When he decided to propose a massive reexamination of U.S. prisons
and criminal laws this past spring, he gave the usual floor speech.

Whereas other senators may get confined to that usually empty chamber
and its daytime C-SPAN audience, Webb went on from there to state his
case by writing a Parade magazine cover story titled "Why We Must Fix
Our Prisons," talking directly to its 30 million-plus Sunday readers.
"Our overcrowded, ill-managed prison systems are places of violence,
physical abuse, and hate, making them breeding grounds that
perpetuate and magnify the same types of behavior we purport to
fear," the writer wrote. Lawmakers who haven't been decorated for
heroism on the battlefield -- and don't have that penetrating gaze --
might have less latitude to broach such themes.

But Webb gets a pass. "He's clearly not a liberal wimp," said Pat
Nolan of Prison Fellowship Ministries, founded by Charles Colson.
"That's what works about this politically. He's not doing this
because he bleeds for prisoners." On its face, Webb's proposal is
bolder in rhetoric than in practice, to put it mildly.

He wants to -- brace yourselves -- form a bipartisan commission! (The
proposal is included in a bill that has attracted more than two dozen
co-sponsors, but has yet to be voted on.) The commission is supposed
to, among other things, come up with recommendations for reducing the
overall incarceration rate, decreasing prison violence and improving
treatment of mental illness inside and outside prisons. But it is
commission duty No. 6 that keeps drawing attention, making Webb's
proposal an eye-catcher in the sea of congressional proposals that
might or might not go all the way: "Restructure the approach to
criminalization of, and incarceration as the result of, the
possession or use of illegal drugs, decreasing the demand for illicit
drugs, and improving the treatment for addiction." For once, Webb's
mastery of the English language doesn't sound so masterful.

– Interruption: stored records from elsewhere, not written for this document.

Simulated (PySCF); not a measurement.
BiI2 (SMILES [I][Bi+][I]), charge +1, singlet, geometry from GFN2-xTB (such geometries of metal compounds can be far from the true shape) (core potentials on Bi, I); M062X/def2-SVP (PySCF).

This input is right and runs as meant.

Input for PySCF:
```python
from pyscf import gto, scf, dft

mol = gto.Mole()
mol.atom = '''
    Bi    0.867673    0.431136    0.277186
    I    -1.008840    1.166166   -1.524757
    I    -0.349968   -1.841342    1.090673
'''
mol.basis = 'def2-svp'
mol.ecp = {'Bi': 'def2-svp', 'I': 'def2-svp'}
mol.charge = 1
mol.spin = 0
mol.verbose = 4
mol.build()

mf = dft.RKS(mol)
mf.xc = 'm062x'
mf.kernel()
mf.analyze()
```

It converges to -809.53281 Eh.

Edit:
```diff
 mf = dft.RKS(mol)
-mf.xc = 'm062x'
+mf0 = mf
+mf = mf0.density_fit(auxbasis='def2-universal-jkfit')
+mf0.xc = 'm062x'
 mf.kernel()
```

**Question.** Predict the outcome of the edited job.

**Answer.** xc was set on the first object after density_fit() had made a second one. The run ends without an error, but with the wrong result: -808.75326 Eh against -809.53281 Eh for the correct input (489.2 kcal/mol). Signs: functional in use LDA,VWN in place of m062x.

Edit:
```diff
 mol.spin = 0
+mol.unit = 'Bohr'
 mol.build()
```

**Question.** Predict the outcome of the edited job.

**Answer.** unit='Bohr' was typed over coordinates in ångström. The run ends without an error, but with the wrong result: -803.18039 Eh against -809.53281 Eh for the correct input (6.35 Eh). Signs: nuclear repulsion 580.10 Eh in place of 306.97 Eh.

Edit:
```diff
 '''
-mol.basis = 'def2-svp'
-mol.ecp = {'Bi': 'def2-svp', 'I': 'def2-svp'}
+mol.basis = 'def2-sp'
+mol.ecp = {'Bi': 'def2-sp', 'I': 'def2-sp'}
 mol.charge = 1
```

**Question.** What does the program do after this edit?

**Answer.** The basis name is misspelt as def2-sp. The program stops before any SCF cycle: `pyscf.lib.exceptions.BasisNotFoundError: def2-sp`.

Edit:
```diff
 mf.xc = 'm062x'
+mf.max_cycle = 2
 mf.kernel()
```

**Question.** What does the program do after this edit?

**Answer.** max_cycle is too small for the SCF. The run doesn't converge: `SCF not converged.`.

This reads as arched-eyebrow intriguing, but gimme-a-break murky. Is
he saying that drugs should be decriminalized, or what? In the
Richmond interview, Webb clearly doesn't like where this line of
questioning is going. (After our meeting, his press rep sends an
e-mail, saying how uncomfortable they were and noting that the
tension was "palpable.") Webb scans for tripwires, parsing each
question tossed at him. Once, he says, a journalist tried to trick
him into hoisting a grenade to get some color for a piece.

He didn't fall for it. The senator grumbles that no one should fall
into the easy assumption that his interest in drug policy might be
inspired in some way by his time in Vietnam, a war so often depicted
on the big screen through a gauzy haze of pot smoke. "I saw far more
drugs at Georgetown Law Center than I ever saw in the military," says
Webb, who earned a law degree at Georgetown in 1975. Webb wants to
frame his project as a sweeping examination of the American criminal
justice system, a thoughtful study that defies simplification or
distillation. He notes that he doesn't want to "pre-judge" before the
commission has even been formed.

But he does provide a list of "findings" in his bill to get any
future commission started. Those findings, which echo Webb's speeches
and his public comments, describe a criminal justice system in
desperate need of repair.

He points out that 2.38 million people are locked up in the United
States, "five times the world's average incarceration rate," and that
7.3 million Americans are either incarcerated or on probation or
parole --"an increase of 290 percent since 1980." "Either we have the
most evil people on Earth living in the United States," Webb said
when he introduced his bill March 26, "or we are doing something
dramatically wrong in terms of how we approach the issue of criminal
justice." In his bill, he goes on to state that high incarceration
rates have not lessened the availability of drugs and says that
"treating addiction will significantly help decrease demand." He also
paints a grim picture of life inside the nation's prisons, citing
high HIV rates among inmates and disturbing levels of sexual abuse
behind bars. But what about commission duty No. 6? This one looks
like it could be big. Does this mean he'd support decriminalizing or
legalizing drugs? "Everything should be on the table," Webb says.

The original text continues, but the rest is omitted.